For a long time, I have been thinking about writing this piece, for my other blog, Nothing to Declare, where I write mostly on music,. books, and culture. Though in terms of content, it belongs more to that blog, I did not put it there because of a promise that I had made to myself when I started that blog: that I would not write pure thoughts and reflections there but would highlight less discussed aspects in the above mentioned areas, with information and facts. Something that would help the readers to research further and add to our collective knowledge. This piece, as you will agree, does not exactly satisfy that requirement.

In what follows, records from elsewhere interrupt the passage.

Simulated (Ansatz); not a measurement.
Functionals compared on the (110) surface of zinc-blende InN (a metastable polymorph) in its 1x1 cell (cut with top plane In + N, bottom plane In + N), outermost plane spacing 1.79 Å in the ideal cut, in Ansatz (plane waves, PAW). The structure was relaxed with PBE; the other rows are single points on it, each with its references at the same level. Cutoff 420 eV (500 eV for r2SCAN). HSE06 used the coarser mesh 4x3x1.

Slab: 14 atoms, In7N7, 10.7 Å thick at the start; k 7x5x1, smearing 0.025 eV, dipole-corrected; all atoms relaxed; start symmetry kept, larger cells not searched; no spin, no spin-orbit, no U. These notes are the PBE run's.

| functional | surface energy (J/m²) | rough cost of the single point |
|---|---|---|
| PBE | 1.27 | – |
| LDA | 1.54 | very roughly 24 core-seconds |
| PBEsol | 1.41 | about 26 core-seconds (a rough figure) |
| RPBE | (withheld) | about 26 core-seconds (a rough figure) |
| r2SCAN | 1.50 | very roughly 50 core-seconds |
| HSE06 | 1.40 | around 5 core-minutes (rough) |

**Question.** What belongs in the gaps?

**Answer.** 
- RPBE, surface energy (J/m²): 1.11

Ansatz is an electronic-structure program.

What do I mean by The Naïve and the Sentimental Journalist? Many of you would recognize that the beautiful headline is lifted and paraphrased slightly from the title of the Nobel Prize winning writer Orhan Pamuk’s book, The Naïve and the Sentimental Novelist. Pamuk himself borrows the words from a famous 18th century German essay by Fredrich Schiller, called Über naïve and sentimentalische Dichtung (On naïve and Sentimental Poetry). “The word Sentimentalisch in German used by Schiller to describe,” Pamuk explains, “the thoughtful, troubled modern poet who has lost his childlike character and naïveté, is somewhat different in meaning from the word sentimental, its counterpart in English.” Adds Pamuk, “Schiller uses the word Sentimentalisch to describe the state of mind which has strayed from nature’s simplicity and power and has become too caught up in its own emotions and thoughts.” The sentimental poet, according to Schiller, is exceedingly aware of the poem he writes, the methods and techniques he uses and the artifice involved in his endeavor.
The underlining is mine. Actually, it is this definition of the so-called sentimental—now that we have understood what it really means—poet that I apply to what I would like to call the sentimental journalist. If the English language meaning of that word bothers you too much, you can call him by any name, as long as you appreciate what I am saying: the journalist who is extremely concerned about how his work would be received and is exceedingly aware of the tools and techniques that he uses to influence that.
A journalist, of course, is no poet. And unlike the poet of the nature, he cannot be naïve and innocent. But here, I would urge the readers to equate, in their minds, the fundamental beliefs and values in journalism, to nature. And the journalists I refer to are the ones who are—or are expected to—stray away from these beliefs and values.
There are a very few universal beliefs in journalism, though how they are defined may vary. And they are complete loyalty to the reader, complete loyalty to the facts rather than a journalist’s own thoughts of what is right, and a simple and uncomplicated writing that would not conceal the facts. Every journalist knows these.
Over the years, there have been tools and techniques to beautify journalistic pieces to make them more appealing, to attract more readers and so on. But all along, the reader always remained supreme, even as what should be done with him—entertain, inform, educate, sensitize…—kept getting debated.
But of late, with some fundamental changes in the way information is reported and consumed, that basic belief is getting threatened. Even as the world, by and large, is celebrating the freedom for common people and the diminishing impact of the filters such as traditional media establishments because of the advent of Internet—and there are some very good reasons for that—this has led to dilution in certain basic assumptions about what to expect from media. Credibility is one example of that.
The raison d’être of this piece—however unfashionable, conservative it seems—is to sensitize about that credibility crisis and not at all to argue for the old order. The change Internet has brought about is, by and large, positive but it is not wise to overlook the issues that are/may be there.
The idea of this occurred to me when I heard a “new media” expert urging the young journalists in a training session to “forget the reader and write for the search engine”. Call me by any name, but I am unable to digest that, even after a few months of hearing it, and what with all the new developments happening in Internet and social media all around.
And his entire session was devoted how exactly to do that. To be fair to him, he just put it crudely enough to “shock” me. But increasingly, that is what many media organizations are trying to do, when they are trying to “reinvent themselves”–teaching young journalists to forget the concept of a reader. I remember one of the editors in my early days of journalism telling us to think about a real person while conceptualizing a feature and think how and why it would help that person.
We have drifted 180 degrees away when we say you do NOT need to worry about the reader. In fact, you need not bother who he is. What you should worry about is keywords, headlines, how many links you are putting, how you should have your headline—does not matter if it does not reflect what you are saying in the text below.
Pamuk’s (actually Schiller’s) Sentimentalisch novelist/poet is not doing it with an explicit objective that is anything other than appealing to his reader; but the new journalist is doing it to achieve some other objective—to compete, as many would proudly describe it.